One way consumers have found to help avoid bill shock is by using bill smoothing.

What is bill smoothing?

Bill smoothing is a way of paying smaller amounts more frequently to the provider who is billing you, rather than paying one large bill a few times a year. This can be done in two ways: a formal payment plan with the service provider, or informally making more frequent payments on your own.

With the formal bill smoothing structure, the provider creates a payment plan where you pay a portion of an estimated bill at regular intervals. It works by calculating the total estimated cost of your energy bills for the next 12 months and then splitting the amount into equal weekly, fortnightly, or monthly payments.

In order to calculate this, your provider will look at your energy usage over 12 months and compare you to customers in your area with similar usage patterns. Rather than paying quarterly bills throughout the year of varying amounts, you would pay the same amount each week, fortnight or month.

Then if your actual usage is higher than what you’ve already paid, you would receive a bill to cover the difference at the end of that quarter or year. Likewise, if your actual usage is less than your bill smoothing payments, you would be “ahead” on your next bill.

CANSTAR’s Former Editor-in-Chief, Justine Davies, spoke to Channel 9 News about the pros and cons of bill smoothing, as well as who offers it.

Source: canstar

Who offers bill smoothing?

A formal bill smoothing structure is common among energy retailers. At the time of writing, the following energy providers offer bill smoothing:

  • AGL
  • Click Energy
  • Diamond Energy
  • Power Direct
  • Origin Energy
  • Red Energy

Some energy retailers are also offering “fixed cost” plans, which calculate a tailored monthly cost for customers based on how much energy they’ve used in the past and how they heat and cool their home.

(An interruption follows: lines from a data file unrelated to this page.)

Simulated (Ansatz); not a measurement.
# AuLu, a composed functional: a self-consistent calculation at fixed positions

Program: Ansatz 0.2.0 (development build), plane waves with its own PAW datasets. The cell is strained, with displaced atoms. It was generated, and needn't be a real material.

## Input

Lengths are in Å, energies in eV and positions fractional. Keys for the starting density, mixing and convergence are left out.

How to do your own bill smoothing

If you find paying small amounts regularly an easier form of budgeting, you can easily do your own “bill smoothing” by setting up regular BPay deposits towards your usual large bills. That way, when you receive your actual bill in the mail, there should not be too much left to pay.

Case study on bill paymentsJulie’s Smart Plan

Julie’s car registration is $800 per year, billed annually. Rather than pay one lump sum amount, Julie has set up a BPay direct debit of $30 per fortnight, so that by the time she receives her registration notice in the mail there is only around $20 left owing. She has also set up payments of $40 per fortnight and $20 per fortnight to cover her electricity bill and phone bill respectively.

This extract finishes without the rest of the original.